On this street look for the purple window-panes. Because of a chemical imperfection in their making in London, they turned their present color with an assist from the sun. At 29 1/2 Chestnut is the home of Shakespearan actor Edwin Booth. It is the only house on the street with a main entrance facing on the side, complete with small lawn and garden (Most of the houses have their gardens in the rear.). At No. 50 is the Francis Parkman House -- he was the historian -- built in 1824. You will note that some of the larger houses have wrought-iron balconies, as do other homes on the hill.
West Cedar Street: It tuns into Chestnut Street, and most of its houses, while elegant, are medium size. Go right. By the time you reach No. 63, once the home of author John Marquand ("The Late George Apley"), this street is not too attractive.
Pinckney Street: From the corner of Charles Street and running uphill, you pass some fine examples of late Federal architecture, but by the time you reach Revere Street the area disintegrates, although efforts are under way to restore this slice of land.

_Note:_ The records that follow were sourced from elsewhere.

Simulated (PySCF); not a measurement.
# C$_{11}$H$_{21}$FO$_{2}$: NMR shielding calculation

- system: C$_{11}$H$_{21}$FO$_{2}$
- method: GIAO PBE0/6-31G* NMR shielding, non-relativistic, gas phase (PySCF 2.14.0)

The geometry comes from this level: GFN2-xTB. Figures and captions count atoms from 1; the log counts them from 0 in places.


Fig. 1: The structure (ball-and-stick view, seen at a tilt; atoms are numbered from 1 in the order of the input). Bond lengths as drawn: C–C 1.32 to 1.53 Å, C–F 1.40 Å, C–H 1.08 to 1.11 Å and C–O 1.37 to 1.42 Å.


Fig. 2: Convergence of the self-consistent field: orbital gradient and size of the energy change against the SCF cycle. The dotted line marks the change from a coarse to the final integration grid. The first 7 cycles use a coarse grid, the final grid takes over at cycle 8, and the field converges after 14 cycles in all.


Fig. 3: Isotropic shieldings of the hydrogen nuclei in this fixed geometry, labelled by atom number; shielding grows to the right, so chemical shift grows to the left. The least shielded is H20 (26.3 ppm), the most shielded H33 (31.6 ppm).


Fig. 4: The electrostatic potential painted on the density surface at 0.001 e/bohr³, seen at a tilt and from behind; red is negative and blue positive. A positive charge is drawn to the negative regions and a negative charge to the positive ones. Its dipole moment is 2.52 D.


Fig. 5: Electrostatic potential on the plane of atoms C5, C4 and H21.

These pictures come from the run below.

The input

Lower Chestnut Street (and streets on either side of it): The old stables have been converted into studios, houses, apartments, antiques shops, decorators' salons. The rest of this particular area is Neo-Federal.
Charles Street: It gives purists a wrench to see some of the old mansions -- gems -- with shops at street level. However, Charles is lively, clean (except for some littering), and has a wide variety of specialized business places, also restaurants, expensive markets, and four florists. It's usually busy with lots of young people, a scattering of old-line family ladies shopping carefully, a stream of antiques shops. If you are doing a foot tour, you might as well eat here; there is everything from a snack to meal. The restaurants are all on a par, nothing too sensational in the way of cuisine.
Upper Beacon Street: Start at 10 1/2 Beacon Street, the Boston Athenaeum, which well may be said to be the country's outstanding private research library. It was from this library that Boston's Museum of Fine Arts was founded. The Athenaeum is open to one-time visitors. Check in at the front desk and inquire about the guided tour. It is also famous for its fine period paintings, sculpture, furniture, and objects d'art. Go a few yards to your left and enter the main part of the State House, built in 1795, probably Bulfinch's greatest work. Get a guide map from the information desk in the lobby and make a tour.
Opposite the front entrance of the State House is the St. Gaudens statue in relief of Colonel Shaw, his horse, and the black regiment he recruited and commanded during the Civil War.